GBP/JPY continued to stay in tight range above 132.66 minor support last week as consolidations continued. Initial bias remains neutral this week and more sideway trading might be seen. As noted before, another rise cannot be ruled out with 132.66 intact. But even in such case, we'd expect strong resistance at 61.8% retracement of 145.94 to 126.73 at 138.60 to limit upside and bring down trend resumption finally. On the downside, break of 132.66 will flip intraday bias back to the downside for 130.42 minor support. Break there will suggest that whole recovery from 126.73 is completed and will target a retest of this low first.

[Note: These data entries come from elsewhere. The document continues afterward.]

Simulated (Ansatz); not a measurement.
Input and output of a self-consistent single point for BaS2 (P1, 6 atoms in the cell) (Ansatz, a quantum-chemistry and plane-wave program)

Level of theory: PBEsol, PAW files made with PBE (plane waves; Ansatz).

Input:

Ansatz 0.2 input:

In the bigger picture, no change to our bearish view that rebound from 118.81, which is treated as correction in the larger down trend from 2007 high of 251.09, has completed at 163.05 already after failing to sustain above 55 weeks EMA. Fall from 163.05 is tentatively treated as resumption of such long term down trend and should target 61.8% projection of 215.87 to 118.81 from 163.05 at 103.06 next, which is close to 100 psychological level. On the upside, break of 145.94 resistance is needed to invalidate this view. Otherwise, outlook will remain bearish.
In the longer term picture, fall from 251.09 is treated as resumption of multi decade down trend. Note that the fall from 215.87 is not treated as the fifth wave, but the third wave inside the third wave that started at 241.35. Another long term decline is still expected after completion of the correction from 118.81.